I wouldn’t be too quick to cite “bravery” as the staff were accused of ignoring several warnings that there was a child with a firearm in the school, per Zwerner’s attorney. At town halls this month, parents raised a number of complaints about how the district handled (and could have prevented) the situation as well as citing violent student-teacher incidents that happened prior.

Though some school board members agreed leadership should take the blame for the situation, others were not convinced Parker’s termination addressed the safety concerns of parents whose children could have been killed.
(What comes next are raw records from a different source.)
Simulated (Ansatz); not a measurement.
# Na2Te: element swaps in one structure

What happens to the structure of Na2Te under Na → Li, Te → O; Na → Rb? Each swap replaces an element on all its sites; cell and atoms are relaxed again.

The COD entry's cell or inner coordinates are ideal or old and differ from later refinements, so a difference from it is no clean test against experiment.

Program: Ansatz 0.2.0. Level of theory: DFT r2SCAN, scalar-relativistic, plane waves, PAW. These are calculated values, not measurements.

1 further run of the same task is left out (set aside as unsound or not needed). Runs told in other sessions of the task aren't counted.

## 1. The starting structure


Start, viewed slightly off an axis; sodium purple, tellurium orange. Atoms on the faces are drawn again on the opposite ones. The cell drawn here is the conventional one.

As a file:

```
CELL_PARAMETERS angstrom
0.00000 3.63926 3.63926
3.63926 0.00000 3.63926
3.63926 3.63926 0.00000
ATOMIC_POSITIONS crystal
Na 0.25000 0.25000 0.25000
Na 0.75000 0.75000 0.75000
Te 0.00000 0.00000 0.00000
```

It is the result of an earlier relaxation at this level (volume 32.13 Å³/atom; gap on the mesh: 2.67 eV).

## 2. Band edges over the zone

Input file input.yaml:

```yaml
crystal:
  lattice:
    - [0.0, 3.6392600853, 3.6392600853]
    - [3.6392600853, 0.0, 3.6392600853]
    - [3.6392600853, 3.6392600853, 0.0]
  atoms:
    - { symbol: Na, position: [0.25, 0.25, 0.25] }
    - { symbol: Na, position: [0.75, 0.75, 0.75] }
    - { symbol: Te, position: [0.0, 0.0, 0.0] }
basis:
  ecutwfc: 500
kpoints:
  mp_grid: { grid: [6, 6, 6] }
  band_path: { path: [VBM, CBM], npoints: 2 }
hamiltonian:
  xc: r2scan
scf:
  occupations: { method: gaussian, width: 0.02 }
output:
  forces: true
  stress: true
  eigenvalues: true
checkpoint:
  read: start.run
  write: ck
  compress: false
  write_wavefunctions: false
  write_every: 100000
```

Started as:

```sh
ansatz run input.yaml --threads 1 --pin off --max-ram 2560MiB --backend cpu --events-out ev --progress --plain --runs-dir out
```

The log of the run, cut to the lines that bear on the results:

“Getting rid of someone is not going to particularly fix this problem. This is not a Newport News problem, this is a gun problem,” said Gary Hunter, the lone school board member who opposed voting Parker out.

Upon the pending investigation and unclear strategy on how to make the district schools gun-free, Richneck Elementary students are expected to return to school Monday.

Read parents’ reactions from CNN:

The school has been closed since the shooting, with plans to return Monday. And with the first day back looming, parents like Mark Garcia Sr. are expressing their concern. His son is in the student’s class, he told CNN, and has been distraught since the shooting.

“This is a scary situation, my son is still scared,” Garcia told CNN. “He wants to go back to school, but he just wants to know that he’s gonna to be safe, and that’s the biggest thing.”

The school’s alleged failure to act is “horrifying,” Garcia said, adding, “The people who know about this failed us and they failed the security measures of everyone that’s inside of that school.”

Kasey Sypolt, the mother of a fifth-grade student at Richneck Elementary, hopes school officials will take the teachers more seriously in light of the news that administrators were warned prior to the shooting.

“Am I 100% comfortable sending him back? No,” Sypolt said of her child. “But I am hoping that the change in administration is going to make a difference, that they’re going to listen to teacher concerns and take things a little more seriously now.”